Housing reform is a management problem
Zoning and permitting reforms are necessary to unlock housing supply, but more could be done to lower the cost of building new homes.
I recently published a Washington Post op-ed about a question that keeps coming up whenever “abundance” and pro-housing reforms make the news: If we’ve started changing zoning and permitting rules, why don’t we see affordability improving faster?
My argument is pretty simple: legal/regulatory changes (especially zoning and permitting) are necessary, but they may not be sufficient. Reforms underdeliver when they stop at the “we passed a bill” stage—because housing affordability is the end result of a long production chain, and that chain only moves when someone is accountable for making it move.
What the housing supply agenda gets right
For a long time, housing policy talk leaned heavily on demand-side moves—subsidies, credits, and other ways to help buyers or renters pay more. Or it devolved into blame games.
The more recent shift toward supply is a welcome change. Across states and cities, we’ve seen reforms that loosen zoning, simplify permitting, and legalize more housing types—often in places that used to reserve large portions of land for only one kind of housing.
That’s the right direction. When supply can’t expand fast enough and a new generation wants housing, prices rise.
Why results are mixed so far
Many of these reforms are still not clearly delivering broad-based price relief—at least not yet. That doesn’t mean the reforms are wrong. It means we should be honest about what it takes to translate “legalized” into “built,” and “built” into “cheaper.”

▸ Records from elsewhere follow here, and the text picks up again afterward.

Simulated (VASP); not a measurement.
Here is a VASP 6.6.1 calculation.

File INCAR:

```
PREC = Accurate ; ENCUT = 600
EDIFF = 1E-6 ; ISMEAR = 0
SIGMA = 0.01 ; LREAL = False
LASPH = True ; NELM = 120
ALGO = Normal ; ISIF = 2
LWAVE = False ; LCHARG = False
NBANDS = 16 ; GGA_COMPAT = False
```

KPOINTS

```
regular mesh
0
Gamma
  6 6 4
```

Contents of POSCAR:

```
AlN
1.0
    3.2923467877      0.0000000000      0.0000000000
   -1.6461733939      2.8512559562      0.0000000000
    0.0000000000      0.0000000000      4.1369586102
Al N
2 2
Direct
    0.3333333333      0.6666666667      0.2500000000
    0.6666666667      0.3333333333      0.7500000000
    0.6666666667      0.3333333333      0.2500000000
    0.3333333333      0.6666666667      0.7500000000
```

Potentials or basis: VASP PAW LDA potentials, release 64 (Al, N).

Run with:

A few reasons the affordability payoff can take longer than advocates (or critics) expect:
Timing and implementation delays. Many reforms have been tied up in litigation, phased in slowly, or require agencies and local governments to rewrite rules before anything changes on the ground.
Housing supply is a pipeline, not a switch. Permits need to turn into projects; projects need to become completed homes; completed homes need to be numerous enough to influence the broader market.
Short-run economic headwinds can swamp early gains. Interest rates, construction costs, and demand pressures can overpower near-term effects even when permitting activity improves.
In other words: some places are successfully changing what’s allowed and what gets permitted (including more “missing middle” housing). That’s meaningful progress. But it’s not automatic, it’s not always fast, and the positive effects (towards more affordable housing) can be masked by other economic factors.
The other half of the affordability equation: the cost to build
Even if zoning and permitting are fixed, housing can remain expensive if it’s still costly to produce. As I wrote, “Legalizing more housing is only one part of a much larger system that determines housing costs.” The production cost isn’t driven only by land and labor. It’s also shaped by layers of regulation that sit “on top” of zoning: building codes, design requirements, energy rules, and a long list of mandates.
Some of these rules provide benefits people clearly want and are willing to pay for. Others add costs with fuzzier returns.
The big takeaway on building cost is this: even if a housing unit can be more easily built from a zoning and permitting perspective, actual construction costs may mean the new build isn’t economically viable. And if it’s not viable, it won’t get built—meaning the legal reform doesn’t translate into real supply.
Regulatory streamlining with a center of gravity
One of the examples I discuss in the op-ed is Virginia, which pursued a broader regulatory reform effort with oversight from a dedicated central office (its Office of Regulatory Management). The Virginia approach is to inventory existing rules, eliminate unnecessary requirements, and justify what remains. Within that broader effort, Virginia streamlined parts of its residential building code, and state officials estimated the change reduced the cost of constructing a new home by $24,000.
I also point to other state efforts with similar “system-wide” ambitions—initiatives that force agencies to re-justify rules, set reduction targets, or require staged cuts with legislative oversight.
I used to stand by the axiom, “What gets measured, gets managed.” But these days, having studied broad reform efforts across numerous states and jurisdictions, I’ve refined my take. Measurement alone doesn’t appear sufficient if no one is handed the job of management. Looking across states at where red tape reduction has been very successful vs. moderately or not successful, I’ve identified one common thread: where reform has a real management structure, it’s more likely to translate into real change. Virginia’s Office of Regulatory Management is a great example of creating a management job in charge of effecting the reform.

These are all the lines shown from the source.